John Lennon and Yoko Ono documentary explores the making of ‘Imagine’
Director Michael Epstein utilizes never-before-seen footage to tell the fascinating untold story of one of the most famous couples of all time.
NEW YORK – A new documentary is peeling back the curtain on the untold story of John Lennon’s 1971 album, “Imagine.”
In “John & Yoko: Above Us Only Sky,” fans will be able to learn more about Lennon and wife Yoko Ono, as well as how the intensely private couple leaned on each other personally and professionally while making the groundbreaking record.
Emmy winner Michael Epstein directs the film — which premiered on A&E in March — with a focus on what he calls a “pivotal year” in Lennon’s life.
“It’s a year just after the Beatles have broken up. And just before [John’s] going to move to the United States. The film does touch on why John loved [Yoko] and what their union was. And why Yoko saved John,” Epstein explained to Fox News.
“It was more than just a love affair,” he added. “You know they were artists who worked together and I think John was able to find his voice through Yoko. She helped him fully realize himself as an artist and I know that a lot of Beatles fans . hate that notion the idea that she took him from us.”
Yoko Ono (L) and John Lennon (Iain-Macmillan-©-Yoko-Ono-Lennon)
According to Epstein, work on the film started “with a phone call from Yoko” who revealed she and others wanted to “open the vaults” and rerelease the music. Epstein described how Ono, now 86 years old, wanted the public to “get a chance to see John” again.
Epstein said he had to sift through hundreds and hundreds of hours of raw footage and home movies that contained everything from “John sitting on the toilet” to “this very quiet experimental film that he made that I’d heard rumors about for years.”
While looking through all the footage, Epstein said he discovered a “quietness to John.”
“You got to see the real them, not the person that they are sitting across from a chair or the person that they are in a press conference or in a concert but just him hanging out,” he added.

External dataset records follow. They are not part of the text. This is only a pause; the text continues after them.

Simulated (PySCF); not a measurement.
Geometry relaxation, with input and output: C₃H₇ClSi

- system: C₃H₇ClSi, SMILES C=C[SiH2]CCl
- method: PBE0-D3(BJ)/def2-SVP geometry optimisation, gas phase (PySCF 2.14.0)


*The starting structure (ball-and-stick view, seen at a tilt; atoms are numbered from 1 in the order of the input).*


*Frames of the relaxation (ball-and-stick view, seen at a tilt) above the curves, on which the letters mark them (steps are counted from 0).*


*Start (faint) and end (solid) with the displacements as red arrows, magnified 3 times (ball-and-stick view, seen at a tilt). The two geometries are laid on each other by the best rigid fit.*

Epstein hopes the audience takes away the same understanding.
“I think if people can take one thing from [the documentary], it is they get a little bit closer to John,” he admitted. “They get a little bit more intimate with John and with Yoko and they understand them and feel them a little bit more.”
“John & Yoko: Above Us Only Sky” is available to stream on Netflix and is also available on DVD and Blu-ray now.